Extended Forecast

Extended Forecast
Valid: Thu 01 Aug 2013 06:00 to Fri 02 Aug 2013 06:00 UTC
Issued: Wed 31 Jul 2013 05:03
Forecaster: TUSCHY

A level 1 was issued for Ireland mainly for heavy rain, severe wind gusts and tornadoes. An isolated large hail event is possible, too.

SYNOPSIS and DISCUSSION

A potent upper trough continues to amplify west of Europe with strengthening ridging downstream over S/C Europe. Another upper trough over N-Europe weakens and breaks open into a closed low which exits the N-Baltic Sea to the southeast.

An extensive surface high pressure area over most parts of Europe keeps conditions stable regarding initiation of deep moist convection.

Scattered thunderstorms are expected to develop from C-Sweden, S-Finland further to the SE. This activity evolves along and ahead of a gradually eastward moving surface cold front. DLS of 15 m/s might support an isolated organized thunderstorm event with large hail the primary risk. A marginal level 1 may be added in later outlooks in case CAPE either remains in the 500 to 800 J/kg MLCAPE range or even improves over S-Finland.

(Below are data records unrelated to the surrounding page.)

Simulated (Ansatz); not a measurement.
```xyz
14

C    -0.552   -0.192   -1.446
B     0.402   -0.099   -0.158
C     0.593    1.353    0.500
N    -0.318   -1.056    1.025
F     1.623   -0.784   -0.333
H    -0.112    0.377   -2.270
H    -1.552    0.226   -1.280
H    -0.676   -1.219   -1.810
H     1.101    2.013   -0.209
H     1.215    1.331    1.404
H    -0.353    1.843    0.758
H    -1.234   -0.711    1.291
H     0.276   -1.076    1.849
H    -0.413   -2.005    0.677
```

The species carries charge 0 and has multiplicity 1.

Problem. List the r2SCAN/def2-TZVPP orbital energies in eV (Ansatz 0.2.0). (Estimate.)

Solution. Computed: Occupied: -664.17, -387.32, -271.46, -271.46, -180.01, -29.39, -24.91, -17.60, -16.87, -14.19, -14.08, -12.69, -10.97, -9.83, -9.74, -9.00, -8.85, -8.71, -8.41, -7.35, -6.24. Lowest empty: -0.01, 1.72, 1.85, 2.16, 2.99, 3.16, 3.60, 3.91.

An augmented severe risk might evolve over Ireland and parts of UK. A warm front continues to lift north with a N-S aligned cold front approaching slowly from the west. Hence a broad warm sector covers most of Ireland and UK during the forecast. Some improvement of the mid-level lapse rates is likely with a northward spreading EML plume, which finally covers S/C-UK during the afternoon and evening hours. Rich BL moisture with mean BL mixing ratios in excess of 11 g/kg and improving lapse rates offer increasing MLCAPE over most parts of UK in the order of 500 to 1000 J/kg. Further west, over Ireland, the characteristics of a true subtropical air mass with weak lapse rates remain, which also lowers MLCAPE build-up substantially. Only SW/W Ireland might see 400 to 800 J/kg MLCAPE due to deepening BL moisture along the gradually eastward moving cold front.

Initiation over Ireland will be most probable due to the eastward sliding cold front and the placement beneath the left exit region of a powerful 40 / 50 m/s 500 / 300 hPa jet streak. 20 to 30 m/s DLS overspread the cold front and should offer plenty of shear for temporarily organized storms. The near parallel alignement of the cold front to the jets should support rapid thunderstorm clustering and upscale growth with numerous clusters affecting and leaving Ireland to the north. A sub-1000 hPa depression just west of Ireland increases ageostrophic deflection of the BL wind field, so substantial LL shear (15 m/s and 200 m^2/s^2 SRH-1) is forecast. Combined with LCLs blow 800 m, an enhanced tornado risk exists with any more discrete thunderstorm. Otherwise, severe wind gusts and flash flood producing rain is possible. The level 1 was extended towards E-Ireland mainly for the rainfall risk.

Further east over UK, missing forcing and moderate capping keep CI probabilities low for now. Foci for isolated initiation could arise along inland moving sea-breeze fronts or along a confluent LL flow regime over N-UK/Scotland during the afternoon hours onwards, but confidence in that scenario remains too low for issuing a level 1 that far out. In case of CI however, strong shear and moderate CAPE would support organized convection with large hail, strong to severe wind gusts and an isolated tornado event. A 50-% lightning area was added for the offshore areas just E of UK due to persistent signals of an overnight thunderstorm cluster.